Social marketing lessons from Citizen Marketers - When People Are the Message

Jackie Huba and Ben McConnell wrote this influential about the rising power of consumer voice in today's internet age (expecially the social media aspect) and what companies can do about it.

Highlights:

Chapter 1: Filters, Fanatics, Facilitators, and Firecrackers
People who create content on behalf of products, brands, companies or other people can be classified into four different categories: Filters, Fanatics, Facilitators and Firecrackers. The 4 F's. 

Chapter 2: The 1 Percenters
Citizen marketers don't do what most people do. They live and work on the edges of mass culture. As the creators of content, they are also the shapers of culture... from its edges.

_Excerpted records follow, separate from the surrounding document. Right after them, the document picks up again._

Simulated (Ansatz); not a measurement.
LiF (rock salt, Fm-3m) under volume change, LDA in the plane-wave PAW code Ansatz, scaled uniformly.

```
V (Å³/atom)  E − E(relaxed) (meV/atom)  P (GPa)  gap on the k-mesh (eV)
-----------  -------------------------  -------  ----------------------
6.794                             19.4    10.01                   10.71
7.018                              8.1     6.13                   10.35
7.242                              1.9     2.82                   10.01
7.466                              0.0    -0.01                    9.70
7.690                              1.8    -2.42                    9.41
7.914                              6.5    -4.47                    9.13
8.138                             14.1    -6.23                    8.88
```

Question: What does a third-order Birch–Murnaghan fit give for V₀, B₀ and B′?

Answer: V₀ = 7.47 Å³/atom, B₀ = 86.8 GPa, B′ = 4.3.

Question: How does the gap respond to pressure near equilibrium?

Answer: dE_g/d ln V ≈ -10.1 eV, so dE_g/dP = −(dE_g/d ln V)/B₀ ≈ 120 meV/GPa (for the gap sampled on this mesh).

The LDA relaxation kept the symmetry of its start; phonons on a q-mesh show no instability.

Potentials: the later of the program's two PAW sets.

Chapter 3: The Democratization of Everything
As we shape our tools, our tools shape us, Marshall McLuhan once wrote. People blog, podcast and create online community forums because it's easy.

Chapter 4: Everyone is a Publisher; Everyone is a Broadcaster
The seismic earthquakes rocking the economic foundations of traditional media are caused by the clannish nature of social media networks. With the Internet as their worldwide distribution platform, citizen marketers are building audiences that rival local newspapers and cable television shows.

Chapter 5: Hobbies and Altruism
Why, exactly, would someone spend months, if not years, dedicating himself to creating content and building community around a commercial product, brand, company or person as a volunteer? Because his work is a hobby, and hobbies are fun. But deeper than that, hobbies grant participants the permission to consider their work as recreation while it subconsciously works as ideological re-creation. Their hobby replicates the skills of the workplace and adds value that may be lacking from it.

Chapter 6: The Power of One
Why does the work of some citizen marketers spread more than others? We examine how citizen-create memes catch fire and explode into mainstream media. We delve into how influential citizen marketers are driving sales for the objects of their affection.

Chapter 7: How to Democratize Your Business
The foundations of social media share many similarities to the foundations of democracy: Freedom of speech and self-expression, the right to assemble, the right to vote. Some businesses that create a democratized culture, where the community has a say in outcomes, find that a culture of community participation drives word of mouth and a strong sense of loyalty.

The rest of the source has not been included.